My husband says we are now finally getting into the 21st century. By that, he means we buckled down and purchased an e-reader. I’ve read the pros/cons regarding both Amazon’s Kindle Fire, Apple’s version, and the Nook. I wanted something that I could use on the road to check email, view documents, etc. but also use to read books. I figured, heck I’m an author, I better know how an e-reader works! It’s an investment in my career, if you will.
I went ahead and bought the Nook Tablet, which pretty much does whatever all I need it to do. I can check email, although it does not allow me to check my business email. Doh! After a frustrating few days, I realized that I can check it if I go through Yahoo’s business center login. Then it’s just awful slow because it’s not a mobile webpage. See, I’m learning the lingo. I figured out also how to get books from my library onto it. I’m not so much of a fuddy-duddy after all. I do think I’m the last person on Earth to not have Internet on her phone. I am the only one I know who does not, and I refuse to do that. With Wi-Fi practically everywhere, why would I pay a separate monthly fee just so I could be “connected” 24/7? I really tremble at the idea of being online all the time. Of being accessible.

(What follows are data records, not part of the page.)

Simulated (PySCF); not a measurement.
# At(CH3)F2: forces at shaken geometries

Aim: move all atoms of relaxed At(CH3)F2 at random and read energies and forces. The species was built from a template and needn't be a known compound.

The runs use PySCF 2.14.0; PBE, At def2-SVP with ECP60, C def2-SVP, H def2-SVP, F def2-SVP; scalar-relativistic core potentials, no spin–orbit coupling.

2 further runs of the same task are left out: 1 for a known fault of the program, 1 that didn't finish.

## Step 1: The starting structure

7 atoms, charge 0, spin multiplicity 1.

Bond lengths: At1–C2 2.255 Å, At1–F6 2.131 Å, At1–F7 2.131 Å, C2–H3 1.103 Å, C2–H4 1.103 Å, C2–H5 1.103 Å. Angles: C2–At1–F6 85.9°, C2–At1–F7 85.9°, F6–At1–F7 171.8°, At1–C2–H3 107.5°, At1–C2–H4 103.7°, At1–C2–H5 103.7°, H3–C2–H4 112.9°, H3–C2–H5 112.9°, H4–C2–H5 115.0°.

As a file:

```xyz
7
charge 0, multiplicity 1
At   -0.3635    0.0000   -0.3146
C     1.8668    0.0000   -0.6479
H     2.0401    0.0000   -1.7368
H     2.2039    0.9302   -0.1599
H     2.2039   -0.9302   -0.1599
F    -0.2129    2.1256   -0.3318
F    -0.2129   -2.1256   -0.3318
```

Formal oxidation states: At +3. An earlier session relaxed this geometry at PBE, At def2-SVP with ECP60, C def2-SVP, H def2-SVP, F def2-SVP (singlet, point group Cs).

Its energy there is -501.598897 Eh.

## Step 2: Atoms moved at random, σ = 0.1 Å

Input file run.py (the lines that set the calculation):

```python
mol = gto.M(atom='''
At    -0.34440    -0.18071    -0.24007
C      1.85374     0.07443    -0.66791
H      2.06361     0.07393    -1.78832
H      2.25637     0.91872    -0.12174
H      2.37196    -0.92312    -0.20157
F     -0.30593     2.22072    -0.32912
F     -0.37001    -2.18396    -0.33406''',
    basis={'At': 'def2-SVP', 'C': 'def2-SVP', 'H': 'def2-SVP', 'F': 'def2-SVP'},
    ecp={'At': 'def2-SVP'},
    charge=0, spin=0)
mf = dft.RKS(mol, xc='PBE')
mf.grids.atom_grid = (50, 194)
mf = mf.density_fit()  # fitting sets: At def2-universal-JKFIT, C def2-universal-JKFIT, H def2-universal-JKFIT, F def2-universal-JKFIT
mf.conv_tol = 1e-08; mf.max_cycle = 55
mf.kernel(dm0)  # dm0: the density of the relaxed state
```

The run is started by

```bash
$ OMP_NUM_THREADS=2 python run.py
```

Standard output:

The customer service online/phone for the Nook is pretty bad. I was told I couldn’t download a Yahoo email app because it does not support Yahoo email. Huh? But I am thankful so far I haven’t needed their unhelpful help.
I feel as though I am in some sort of waiting period. I haven’t really wanted to work very much, not even write that much. It’s a strange space I am in right now. My husband says it is fatigue from the month-long practically 90 hours/week I was putting in during the book launch, but maybe he is being nice.
I finished a personal essay last week, which totaled almost 7,000 words. I sent it to Memoir (and), but that’s the only place I’ve sent it to. The only person who’s read it is my husband. Perhaps that is a mistake, and I need more input. But otherwise, I’ve been staring a lot out of the window in my office, watching the cars go by and the people check their mail. Last week three gunshots were fired from a house down the street from us. Apparently a house party got ugly, and a house party filled with National Guardsmen no doubt. Police came, there was a stand-off, and we think we saw one of the participants flee the scene, but it was mid-morning, and we were still unsure of what we were seeing. So I stare at that house trying to figure out what happened in there, and why I have not been able to find anything about it in the paper, and basically just procrastinating. (I swear, I do not live in the ghetto. Everyone here owns a gun and drinks. It’s like a state law or something.)
Meanwhile, I received a pretty generic rejection from Boulevard. The sales of my book on Amazon have gone down. What? No depressing book about starved, abused boys in an orphanage in India for a Christmas gift or as a stocking stuffer? Come on, Santa! Okay, I am being kind of silly. Must. Sign. Off.
I’m reading your novel right now. I bought it through my local indie bookstore, so that may account for your Amazon sales slump.
Better indie bookstore than Amazon. Am excited to hear your thoughts on it after you’re done.